Moody's: Renewables boom poses credit risk for coal and gas power plants
The report, entitled European Utilities: Wind and Solar Power Will Continue to Erode Thermal Generators’ Credit Quality, warns that the rapid increase in renewable energy capacity in many European markets could seriously damage the financial prospects of coal and gas-fuelled power plants in the near to medium term.
“Large increases in renewables have had a profound negative impact on power prices and the competitiveness of thermal generation companies in Europe,” said Scott Phillips, an assistant vice president and analyst at Moody’s Infrastructure Finance Group, in a statement.
“What were once considered stable companies have seen their business models severely disrupted and we expect steadily rising levels of renewable energy output to further affect European utilities’ creditworthiness.”
The report acknowledges that the credit risk of conventional power plants could be boosted by the introduction of so-called capacity mechanisms in several countries, whereby governments would guarantee payments to thermal plants that provide back-up power for intermittent renewable energy sources.

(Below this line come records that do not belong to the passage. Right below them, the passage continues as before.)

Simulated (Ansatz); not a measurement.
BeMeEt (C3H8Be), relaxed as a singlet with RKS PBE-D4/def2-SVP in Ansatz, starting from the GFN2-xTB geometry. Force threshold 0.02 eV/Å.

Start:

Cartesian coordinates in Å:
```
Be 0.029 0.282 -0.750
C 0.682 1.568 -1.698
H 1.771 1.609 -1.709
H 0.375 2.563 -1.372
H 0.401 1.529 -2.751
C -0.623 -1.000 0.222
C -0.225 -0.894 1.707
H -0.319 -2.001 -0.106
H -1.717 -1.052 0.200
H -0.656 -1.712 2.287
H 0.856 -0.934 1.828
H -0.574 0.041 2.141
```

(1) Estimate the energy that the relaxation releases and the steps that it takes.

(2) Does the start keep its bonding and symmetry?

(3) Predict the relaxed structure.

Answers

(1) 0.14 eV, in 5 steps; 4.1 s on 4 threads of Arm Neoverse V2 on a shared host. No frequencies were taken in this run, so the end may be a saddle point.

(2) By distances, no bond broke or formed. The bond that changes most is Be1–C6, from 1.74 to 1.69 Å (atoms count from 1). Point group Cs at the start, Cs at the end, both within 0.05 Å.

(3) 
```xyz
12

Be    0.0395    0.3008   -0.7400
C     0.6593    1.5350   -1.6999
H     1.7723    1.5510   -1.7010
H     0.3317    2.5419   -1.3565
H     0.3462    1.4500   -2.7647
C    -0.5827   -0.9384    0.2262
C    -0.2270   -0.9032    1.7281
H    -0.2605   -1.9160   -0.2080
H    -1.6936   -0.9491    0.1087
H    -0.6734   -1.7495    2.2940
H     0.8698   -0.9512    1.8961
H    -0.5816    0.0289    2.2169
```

But it also warns the precise detail surrounding these proposed capacity mechanisms is yet to be finalised and argues that cash-strapped governments and consumers are unlikely to authorise lucrative payments.
“European utilities can hope for favourable new policies such as capacity payments but these may be difficult to achieve in the context of affordability,” the report concludes. “Ultimately, renewable companies, utilities and network operators may be forced into a three-way lobbying battle to secure a share of the total revenue pot. Utilities must therefore adapt to this new paradigm or risk being squeezed out.”
In addition, Moody’s predicts that the EU’s attempts to address intermittent renewable energy generation by improving integration between different national energy markets to create a European super grid will benefit energy generators in regions where there is over-capacity and low energy prices, such as the Nordics, at the same time as leading to lower credit ratings for operators in high priced regions such as the UK.
Moreover, the report predicts that fledgling investments in energy storage technologies also have the potential to be “credit negative” for thermal power plants, as if successful they will allow renewable energy generators to store power and release it at times of peak demand.
The report follows similar warnings from the Carbon Tracker Initiative, an NGO that has been campaigning for the financial risks associated with carbon intensive businesses to be properly recognised.
Earlier this year, the group called on head of the Bank of England Mervyn King to investigate whether a carbon bubble was developing, whereby highly valued companies were reliant on carbon intensive business models that will not be able to continue if the world is to deliver deep emission reductions.
The group has consistently warned that just five carbon intensive companies in the FTSE 100 are responsible for a quarter of the value of the index, despite their being locked in to unsustainable business models.